For govt employers and govt employees — including teachers — interest arbitration is a better alternative than striking to resolve economic disputes.
The govt always has enough $ to pay more — just raise taxes. But, it does not follow that govt employees should always get more $/benefits or that taxpayers should always pay higher taxes to support the $/benefits.
When the employer is the govt, political pressure rather than economic pressure will ultimately determine the outcome when govt employees strike. Generally speaking, wages/benefits should be determined by economics, not politics.
If interest arbitration replaces striking, economic rationality will more-or-less replace politics as the determinant of employees’ wages/benefits.
Also, interest arbitration allows the govt officials and the union leaders to implicitly reach agreement via a behind-closed-doors “structured” arbitration award whereby the govt reps, the union reps and the neutral arbitrator implicitly agree on what the award will be and the neutral then issues that award. In the real world, govt employer reps and union reps often know what the “correct” contract should be but neither can agree to this correct contract due to pressure from their respective constituents. Behind closed doors with a neutral arbitrator, each can negotiate a realistic agreement with the neutral arbitrator knocking down irrational demands and providing cover for rational concessions.
Labor Lawyer: A most interesting proposal to the situation in Los Angeles. I’ve always thought much of what ultimately settles a strike is the need to save face. Closed-door meetings with a skilled arbitrator can allow both sides to do so. What is the difference between an “interest” arbitrator and an arbitrator?
In labor parlance, “interest” arbitration is arbitration to determine what a contract will be — usually deciding wages, benefits, etc.. “Grievance” arbitration, by contrast, is arbitration to determine how the existing contract applies to a specific fact situation — i.e., a discharge.
Grievance arbitration is very common — virtually all collective bargaining contracts provide for grievance arbitration and prohibit work stoppages in support of a contract grievance.

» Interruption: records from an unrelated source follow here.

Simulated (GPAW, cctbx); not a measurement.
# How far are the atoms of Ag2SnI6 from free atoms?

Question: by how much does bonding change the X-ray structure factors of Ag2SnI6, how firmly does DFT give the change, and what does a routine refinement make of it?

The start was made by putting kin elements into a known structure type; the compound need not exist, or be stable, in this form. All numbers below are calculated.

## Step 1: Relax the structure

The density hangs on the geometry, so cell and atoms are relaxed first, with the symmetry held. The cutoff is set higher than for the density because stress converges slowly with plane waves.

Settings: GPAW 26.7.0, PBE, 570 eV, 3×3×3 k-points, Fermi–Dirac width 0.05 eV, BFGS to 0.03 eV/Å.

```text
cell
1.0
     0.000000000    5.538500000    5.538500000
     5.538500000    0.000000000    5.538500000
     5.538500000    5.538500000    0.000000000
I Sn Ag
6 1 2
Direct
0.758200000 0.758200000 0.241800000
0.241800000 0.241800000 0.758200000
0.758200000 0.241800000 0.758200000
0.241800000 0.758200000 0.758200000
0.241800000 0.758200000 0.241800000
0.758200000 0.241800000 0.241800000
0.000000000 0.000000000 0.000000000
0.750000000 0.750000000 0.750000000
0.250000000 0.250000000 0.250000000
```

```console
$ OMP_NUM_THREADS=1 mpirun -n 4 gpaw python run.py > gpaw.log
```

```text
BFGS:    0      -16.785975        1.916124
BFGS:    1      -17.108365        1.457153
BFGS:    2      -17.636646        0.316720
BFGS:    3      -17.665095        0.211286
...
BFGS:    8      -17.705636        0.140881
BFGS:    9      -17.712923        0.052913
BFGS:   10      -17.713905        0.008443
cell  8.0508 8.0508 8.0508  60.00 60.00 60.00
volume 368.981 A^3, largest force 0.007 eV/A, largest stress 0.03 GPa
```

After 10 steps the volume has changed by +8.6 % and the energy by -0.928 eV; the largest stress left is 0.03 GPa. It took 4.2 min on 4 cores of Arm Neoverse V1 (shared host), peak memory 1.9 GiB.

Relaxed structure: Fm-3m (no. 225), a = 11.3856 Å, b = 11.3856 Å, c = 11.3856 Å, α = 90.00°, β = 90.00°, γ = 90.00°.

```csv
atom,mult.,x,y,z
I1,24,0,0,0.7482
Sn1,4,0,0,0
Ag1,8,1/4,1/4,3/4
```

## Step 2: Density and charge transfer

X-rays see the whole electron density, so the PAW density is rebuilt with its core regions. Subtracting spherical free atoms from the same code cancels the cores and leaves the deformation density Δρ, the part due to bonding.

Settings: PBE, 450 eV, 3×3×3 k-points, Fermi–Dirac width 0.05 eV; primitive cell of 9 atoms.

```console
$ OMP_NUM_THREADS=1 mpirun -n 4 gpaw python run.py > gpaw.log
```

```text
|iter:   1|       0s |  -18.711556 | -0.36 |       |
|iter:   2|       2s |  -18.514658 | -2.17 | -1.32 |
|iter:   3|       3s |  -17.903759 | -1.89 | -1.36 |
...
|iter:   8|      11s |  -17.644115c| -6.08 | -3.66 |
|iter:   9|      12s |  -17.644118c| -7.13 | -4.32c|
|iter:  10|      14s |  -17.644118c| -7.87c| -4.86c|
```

Interest arbitration is relatively rare — so far as I know, it does not exist in regular private-employer contracts. Private employers do not want to relinquish control of wages/benefits issues to a third party arbitrator. Unions often prefer to strike to get what they want rather than rely on a third party arbitrator (at least that was true back when unions had economic power). The main use of interest arbitration is in the govt sector where public policy strongly discourages strikes. In relatively liberal states/cities, the law provides for interest arbitration and prohibits strikes for govt employees. In relatively conservative states/cities, the law prohibits strikes for govt employees but does not provide for interest arbitration — so the govt employees are dependent on the good will of the govt managers. Of course, there are a few places — usually very liberal — where the law allows govt employees to strike.
Labor Lawyer: Thanks for this most informative distinction.